Ithaca is in the rural Finger Lakes region about 250 miles to the northwest of New York City; the nearest larger cities, Binghamton and Syracuse, are an hour’s drive away by car.

Ithaca is served by Ithaca Tompkins Regional Airport, located about three miles to the northeast of the city center. US Airways Express offers flights to New York LaGuardia and Philadelphia using a mixture of small jets and propeller craft. Northwest Airlink provides twice-daily service to Detroit Metro airport. Many residents travel to Syracuse Hancock International Airport, Greater Binghamton Airport, Elmira-Corning Regional Airport or Greater Rochester International Airport for more service options.

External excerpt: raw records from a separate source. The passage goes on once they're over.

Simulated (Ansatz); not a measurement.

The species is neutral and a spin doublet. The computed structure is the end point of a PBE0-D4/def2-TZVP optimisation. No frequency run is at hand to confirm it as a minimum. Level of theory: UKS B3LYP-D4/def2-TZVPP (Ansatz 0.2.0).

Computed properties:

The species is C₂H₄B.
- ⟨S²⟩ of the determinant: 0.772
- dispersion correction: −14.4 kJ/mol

Ithaca lies at over a half hour’s drive from any interstate highway, and all car trips to Ithaca involve at least some driving on two-lane state rural highways. The city is at the convergence of many regional two-lane state highways: Routes 13, 13A, 34, 79, 89, 96, 96B, and 366. These are usually not congested except in Ithaca proper. There is frequent intercity bus service by Greyhound, Adirondack Trailways, and Shortline (First Transit), particularly to Binghamton and New York City, with limited service to Rochester, Buffalo and Syracuse, and (via connections in Binghamton) to Utica and Albany.

Ithaca is the center of an extensive bus public transportation system - Tompkins Consolidated Area Transit (TCAT) - which carried 3.1 million passengers in 2005.[1] TCAT was reorganized as a non-profit corporation in 2004 and is primarily supported locally by Cornell University, the City of Ithaca and Tompkins County. TCAT operates thirty nine routes, many running seven days a week.

It has frequent service to downtown, Cornell, Ithaca College, and the Pyramid Mall in the neighboring Town of Lansing, but less frequent service to many residential and rural areas, including [[[Trumansburg, New York|Trumansburg]] and Newfield. Chemung County Transit runs weekday commuter routes into Schuyler and Chemung counties, and Tioga County Public Transit runs weekday routes into neighboring Tioga, primarily to serve Cornell employees who prefer to live in these rural counties, or are forced to because of the high house prices near Ithaca.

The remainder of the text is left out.